If you scored 14% on a test, most people would consider that a failure. I see it as showing room for improvement. I recently tried to determine my ‘ancestor score’ and it turned out to be 14%. An ancestor score is the percentage of ancestors in 10 generations that I have identified.
Last Saturday, Randy Seaver of the Genea-Musings blog asked his readers to determine their ancestor score so I played along. In 10 generations, a person will have 1,022 direct ancestors. This starts with your parents and walks through grandparents, great grandparents, etc. Once you add yourself, you have 1,023 people.

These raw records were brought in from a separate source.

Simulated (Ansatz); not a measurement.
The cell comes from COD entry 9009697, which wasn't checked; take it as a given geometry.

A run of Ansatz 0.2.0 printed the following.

I had no problem counting the people in my family tree through the 6th generation, but after that, it becomes difficult to count everyone. After all, a person has 64 4x great grandparents. To ease the burden, I created what is called an Ahnentafel Report. An Ahnentafel Report can be created in most genealogy software programs and places all of the direct ancestors of a particular person (in this case me) in numeric order. It becomes very easy to determine how many ancestors of each generation you have.
You can see my results below. Overall, I don’t consider my score to be horrendous as I have 100% of my ancestors identified through 6 generations and 75% identified through 7 generations. For most people, the 7th generation leads back to the early 1800’s. So I don’t consider this to be a poor score; it just means that I have much more research to do!